State expert: Recession over; slow recovery is on
The economic recovery is still very fragile, but the long recession appears to have ended in both Washington state and the nation, the state's chief economist said Friday.
The Associated Press
Forecast Council: www.erfc.wa.gov
OLYMPIA — The economic recovery is still very fragile, but the long recession appears to have ended in both Washington and the nation, the state's chief economist said Friday.
In his latest quarterly economic report, state economist Arun Raha said key indicators are starting to move upward — a major change from the drops reported in March, and an improvement over flat-line trends in June.
Part of the cautious optimism, Raha said, is tied to unexpected economic strength in East Asia and Western Europe. Countries in those regions usually lag the U.S. in emerging from recession, but they appear to be leading the way out this time, Raha said.

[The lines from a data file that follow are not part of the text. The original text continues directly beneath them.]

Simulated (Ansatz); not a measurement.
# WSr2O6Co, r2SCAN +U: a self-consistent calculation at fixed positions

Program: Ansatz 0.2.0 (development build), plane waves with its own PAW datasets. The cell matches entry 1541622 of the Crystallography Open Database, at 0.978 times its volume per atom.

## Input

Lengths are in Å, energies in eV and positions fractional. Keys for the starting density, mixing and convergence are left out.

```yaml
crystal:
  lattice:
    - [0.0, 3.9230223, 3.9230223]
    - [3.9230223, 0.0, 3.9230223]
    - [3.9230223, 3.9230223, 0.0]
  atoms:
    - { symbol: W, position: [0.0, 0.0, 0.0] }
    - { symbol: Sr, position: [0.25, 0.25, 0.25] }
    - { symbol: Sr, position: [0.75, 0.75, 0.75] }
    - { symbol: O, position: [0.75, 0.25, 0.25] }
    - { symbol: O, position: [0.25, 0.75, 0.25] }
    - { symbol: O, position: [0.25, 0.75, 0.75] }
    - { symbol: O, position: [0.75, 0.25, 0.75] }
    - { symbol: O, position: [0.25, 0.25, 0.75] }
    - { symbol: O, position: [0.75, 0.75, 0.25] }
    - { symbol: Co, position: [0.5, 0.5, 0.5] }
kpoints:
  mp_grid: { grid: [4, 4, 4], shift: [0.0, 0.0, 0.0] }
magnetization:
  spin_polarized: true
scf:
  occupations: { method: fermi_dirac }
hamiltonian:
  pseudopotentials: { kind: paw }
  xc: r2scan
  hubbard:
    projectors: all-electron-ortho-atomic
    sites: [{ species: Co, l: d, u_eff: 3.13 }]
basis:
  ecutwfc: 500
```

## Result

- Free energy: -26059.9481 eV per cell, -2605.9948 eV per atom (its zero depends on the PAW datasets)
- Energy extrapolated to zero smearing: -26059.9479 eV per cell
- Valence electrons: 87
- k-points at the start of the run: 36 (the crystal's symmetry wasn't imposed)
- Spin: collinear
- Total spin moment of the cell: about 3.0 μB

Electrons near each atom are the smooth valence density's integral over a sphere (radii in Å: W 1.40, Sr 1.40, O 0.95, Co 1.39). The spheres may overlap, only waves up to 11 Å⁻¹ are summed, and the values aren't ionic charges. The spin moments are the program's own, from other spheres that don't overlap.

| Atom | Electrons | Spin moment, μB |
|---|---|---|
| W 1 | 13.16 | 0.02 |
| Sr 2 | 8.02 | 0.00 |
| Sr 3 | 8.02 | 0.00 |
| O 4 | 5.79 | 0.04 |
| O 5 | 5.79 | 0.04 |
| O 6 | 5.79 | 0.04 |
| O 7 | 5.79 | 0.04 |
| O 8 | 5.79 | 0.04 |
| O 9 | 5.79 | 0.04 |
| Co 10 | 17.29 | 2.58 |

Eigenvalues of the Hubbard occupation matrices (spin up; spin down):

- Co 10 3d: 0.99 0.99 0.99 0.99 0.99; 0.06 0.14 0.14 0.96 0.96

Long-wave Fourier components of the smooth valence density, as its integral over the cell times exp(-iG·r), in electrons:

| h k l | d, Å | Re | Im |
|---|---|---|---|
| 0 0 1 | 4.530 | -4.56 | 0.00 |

"In fact, something unprecedented is happening: We are seeing a synchronized global recovery under way," Raha told a meeting of the state's Economic and Revenue Forecast Council.
An early overseas recovery bodes well for Washington's manufacturing sector, keyed by Boeing's commercial jetliners. Washington often is called the nation's most trade-reliant state.
Definitive word of the recession's end probably won't come from the official federal source, the National Bureau of Economic Research, until late next year or early 2011, Raha said.
And the recession's end doesn't mean immediate, noticeable improvements for the average consumer or business because the nation's economic recovery is expected to be long and slow.
"Consumer confidence remains low, and spending is bumping along the bottom," Raha said. "If consumers do not pick up the ball and run with it ... we risk a double-dip recession."
Early reports from the back-to-school shopping season showed people are still willing to spend money on their kids, Raha said — but at a lower price point.
Local and regional banks still face significant risks because of their close connections to commercial real estate, Friday's report said.
A key profit center for smaller banks, commercial properties have seen more vacancies and dropping values. If the sector remains weak, credit could contract again — albeit on a smaller scale than before — and crimp the nascent recovery, Raha said.
Washington's unemployment picture also has improved. Raha's report said initial jobless claims in the state appear to have peaked. The forecast council now expects the state's unemployment rate to peak at 9.8 percent in the first quarter of 2010, down from June's peak prediction of 10.5 percent.
Employment, which lags other indicators in an economic recovery, likely will be a key to helping get consumers off the sidelines, state budget director Victor Moore said.
"To feel confident, they still need to see that people are hiring again," he said.